How to P*** People off in Emails

Emails are great. How did we manage without them? I’m only being slightly sarcastic here, because emails have become a critical element of work communications in the 21st century, but we can be swamped by them, resulting in missed request and information unseen.

Hence, an important part of communications skills training is learning how to write emails so you don’t annoy the recipient, and actually get the reply you want – or even get a reply at all.

There are three common ways that you can annoy someone with email communications:

  • ignore requests;
  • don’t address the sender when you reply – just go straight into the message, or miss out the salutation;
  • ‘shout’ at them.
  1. Dealing with requests (when you’ve no time) – or, the art of writing ‘Holding Emails’

Imagine you’re seeking information or clarification on something, so you fire off an email and nothing comes back. You wait a day, maybe two. Perhaps even a week later, zilch. Radio silence. What are you thinking? It’s a bit like being ignored. Actually, it’s completely like being ignored and maybe you are.

Now, let’s look at this as if you’re the recipient. The sender may have requested copies/PDFs/figures/data etc and you just can’t get round to it at the moment. It’s really not the most important task on your ‘to do’ list, what with seeing clients, meetings, collating data for someone else blah, blah, blah, and there’s another 102 emails in your inbox that you have to sort through.

So, this is where ‘Holding Emails’ come in. Personally, I lerrrrvvvvve them. Here’s why:

  • they’re a way of making sure the sender knows s/he is on your radar and attention will be given to their needs;
  • the recipient still gets to maintain task priorities.

So here’s an example of how you’d write a holding email:

“Thanks for your email, Guy. I can collect the data that you need for Friday. Will that be OK?”

I know, Holding Emails aren’t exactly literary masterpieces.

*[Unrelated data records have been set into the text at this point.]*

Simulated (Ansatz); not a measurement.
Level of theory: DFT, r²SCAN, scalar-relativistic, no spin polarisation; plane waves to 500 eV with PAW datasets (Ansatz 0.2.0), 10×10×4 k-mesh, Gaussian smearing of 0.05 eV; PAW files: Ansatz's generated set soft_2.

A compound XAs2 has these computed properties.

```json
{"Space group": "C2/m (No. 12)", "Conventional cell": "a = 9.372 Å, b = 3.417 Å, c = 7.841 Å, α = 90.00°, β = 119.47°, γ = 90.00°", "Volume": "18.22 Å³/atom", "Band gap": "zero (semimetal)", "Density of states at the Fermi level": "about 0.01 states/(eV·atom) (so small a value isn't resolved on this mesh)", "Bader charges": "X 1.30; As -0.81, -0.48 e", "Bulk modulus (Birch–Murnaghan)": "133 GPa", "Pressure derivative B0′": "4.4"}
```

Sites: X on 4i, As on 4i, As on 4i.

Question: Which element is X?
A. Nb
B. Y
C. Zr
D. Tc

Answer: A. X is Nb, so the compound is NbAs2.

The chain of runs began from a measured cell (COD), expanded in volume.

You don’t need an MBA to learn this.

Despite their ease, so few people write these vital messages. It takes half a minute to write and shows you have read and acknowledged the sender’s email. In this example, the chances are that the suggested day will be fine. If not, you can negotiate another time before someone throws a wobbly/their laptop at you. Habitually ignoring requests from colleagues will mean that you’re not a ‘go-to’ person and this will undermine their trust in you. The benefits of sending a Holding Email therefore are as follows:

  • they show you as organised, courteous and know how to manage your time;
  • they convey that you appreciate the importance of the requests of others and can balance these against your own priorities, ie. you are a good team member;
  • they demonstrate you can be trusted. Consequently, this helps build respect and team cohesion;
  • when you’re in need of a bit of assistance somewhere down the line, it’s more likely to come your way, rather than your plea being brushed under the carpet.

As you can see, Holding Emails are so simple and beneficial to both the recipient and author that there’s no reason why you can’t fire one off as soon as the moment arises.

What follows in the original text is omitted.